Tax Hikes Pointless in Weak Economy, South African Lender Says

Tax Hikes Pointless in Weak Economy, South African Lender Says
Illustrative image: Nedbank and Standard Bank, two of the Big Five banks in South Africa. (Photos: Papi Moake/Gallo Images and Waldo Swiegers/Bloomberg via Getty Images)

South African Finance Minister Enoch Godongwana’s plans to raise additional taxes as he tries to arrest runway debt will be ineffective given the battered economy, according to the country’s fifth-largest bank by value.

“Raising taxes in a weak economy is counterproductive, it will not raise that revenue,” said Isaac Matshego, a senior economist at Nedbank Ltd.

Godongwana in November signaled that he would announce new tax measures to raise an additional 15 billion rand ($787 million) in his Feb. 21 budget. The country is facing spiraling debt and growing spending needs that may be exacerbated by elections in which the ruling African National Congress risks losing its national majority for the first time since it took power in 1994.

Lifting taxes would likely squeeze already strained consumers and hurt corporates, particularly in the mining sector where weaker commodity prices and higher operational costs due to incessant power cuts and logistics bottlenecks have hurt profitability.

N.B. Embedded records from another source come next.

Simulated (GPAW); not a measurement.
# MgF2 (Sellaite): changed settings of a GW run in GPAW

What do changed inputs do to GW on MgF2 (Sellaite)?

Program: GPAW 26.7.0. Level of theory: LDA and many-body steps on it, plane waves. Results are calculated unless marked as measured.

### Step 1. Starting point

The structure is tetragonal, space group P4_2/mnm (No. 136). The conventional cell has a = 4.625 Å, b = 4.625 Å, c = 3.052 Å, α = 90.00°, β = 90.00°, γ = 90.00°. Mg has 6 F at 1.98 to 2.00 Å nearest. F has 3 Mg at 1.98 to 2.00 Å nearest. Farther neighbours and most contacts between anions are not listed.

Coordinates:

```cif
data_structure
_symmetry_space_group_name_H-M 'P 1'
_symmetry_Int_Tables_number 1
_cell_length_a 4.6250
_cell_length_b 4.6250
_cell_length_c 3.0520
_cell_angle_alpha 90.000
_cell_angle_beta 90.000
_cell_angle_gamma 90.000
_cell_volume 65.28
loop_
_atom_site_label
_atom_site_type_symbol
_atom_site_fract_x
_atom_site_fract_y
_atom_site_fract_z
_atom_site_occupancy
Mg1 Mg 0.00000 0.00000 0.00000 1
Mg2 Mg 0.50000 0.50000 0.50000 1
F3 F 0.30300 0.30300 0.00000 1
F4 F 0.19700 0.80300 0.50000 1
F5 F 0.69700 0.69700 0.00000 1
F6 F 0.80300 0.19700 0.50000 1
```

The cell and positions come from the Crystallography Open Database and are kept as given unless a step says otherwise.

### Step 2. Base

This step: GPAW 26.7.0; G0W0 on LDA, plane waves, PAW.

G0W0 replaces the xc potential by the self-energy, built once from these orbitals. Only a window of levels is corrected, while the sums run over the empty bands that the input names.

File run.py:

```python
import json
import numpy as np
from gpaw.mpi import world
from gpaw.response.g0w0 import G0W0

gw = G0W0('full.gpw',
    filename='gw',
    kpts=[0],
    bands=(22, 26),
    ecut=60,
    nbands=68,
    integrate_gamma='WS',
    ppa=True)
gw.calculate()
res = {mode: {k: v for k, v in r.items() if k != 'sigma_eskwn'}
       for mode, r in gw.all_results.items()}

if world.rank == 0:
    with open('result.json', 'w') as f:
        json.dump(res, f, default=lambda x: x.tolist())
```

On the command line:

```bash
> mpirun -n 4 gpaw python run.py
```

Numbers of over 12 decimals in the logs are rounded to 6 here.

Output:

“We would not expect higher revenue to come from higher taxes. We saw that happening for instance with VAT,” Matshego said. “With the higher VAT, people just spent less, and there was a drop in tax collections.”

South Africa in 2018 jacked-up value-added tax on some goods and services to 15% from 14%.

Nedbank sees the economy growing 1.1% in 2024, compared with an estimated 0.3% last year.